Parallel system is a CPU that has more than one processing core. In a parallel system, 2 or more cores work simultaneously to perform a single task. Tasks are split into smaller sub-tasks to be shared out among the cores which hugely decreases the time taken to execute a program. E.G: One core can fetch, another can decode and the other can execute the data.
Parallel systems are usually places into 1 of 3 categories:
- Multiple instruction, single data (MISD) systems have multiple processors, with each processor using a different set of instructions on the same data set. E.G: Space Shuttle Flight Control Computers.

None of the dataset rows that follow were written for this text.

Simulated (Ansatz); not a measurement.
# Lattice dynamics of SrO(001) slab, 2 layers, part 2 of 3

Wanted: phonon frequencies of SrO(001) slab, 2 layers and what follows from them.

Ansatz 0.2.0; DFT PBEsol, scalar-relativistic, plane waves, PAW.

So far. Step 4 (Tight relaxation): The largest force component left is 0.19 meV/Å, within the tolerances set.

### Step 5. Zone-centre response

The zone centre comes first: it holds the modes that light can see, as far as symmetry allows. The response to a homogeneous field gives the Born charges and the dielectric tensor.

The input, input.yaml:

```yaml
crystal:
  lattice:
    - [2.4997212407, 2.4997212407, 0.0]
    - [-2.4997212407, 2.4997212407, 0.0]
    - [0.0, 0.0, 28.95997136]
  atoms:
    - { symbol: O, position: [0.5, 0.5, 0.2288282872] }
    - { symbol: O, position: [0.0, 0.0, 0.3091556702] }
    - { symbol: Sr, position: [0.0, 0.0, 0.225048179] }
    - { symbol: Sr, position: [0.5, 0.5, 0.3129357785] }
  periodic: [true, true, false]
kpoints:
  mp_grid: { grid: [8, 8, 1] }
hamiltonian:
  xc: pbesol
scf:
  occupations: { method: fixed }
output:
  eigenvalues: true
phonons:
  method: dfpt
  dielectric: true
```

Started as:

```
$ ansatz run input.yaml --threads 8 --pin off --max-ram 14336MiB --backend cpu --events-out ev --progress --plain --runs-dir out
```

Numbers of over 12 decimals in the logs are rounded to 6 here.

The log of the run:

- Single instruction, multiple data (SIMD) systems have multiple processors that follow the same set of instructions, with each processor taking a different set of data. They process lots of different data simultaneously, using the same algorithm. E.G: Weather Forecasting
- Multiple instruction, multiple data (MIMD) systems have multiple processors, with each processor able to process instructions independently of each other. This means a MIMD system can process a number of different instructions simultaneously. E.G: Flight Simulators.
All the cores in a parallel system need to constantly communicate with each other to ensure that changes in the data of one core is taken into account in the calculations happening in other cores.

At the start of parallel systems the complexity of splitting instructions up to multiple cores to process meant that it was still quicker to use a single core to process an instruction as it needed to split the workload and combine the results at the end. However, programmers have become more adept at writing software for parallel systems and have since made it more efficient.
Co-processing:
Another way of implementing multiple cores is by using a co-processor. This involves another additional processor to the system which is responsible for a specific task, such as graphics card.
GPUs:
This is a type of processor that is dedicated to handling complex calculations needed for graphics rendering. This is a common example of a co-processing system. GPU’s are usually located on a separate graphics card that requires their own heat sink to function properly. Popular examples of GPU manufactures include nVidia and ATI, each having their own hardware design and specialist programming techniques to ensure best performance.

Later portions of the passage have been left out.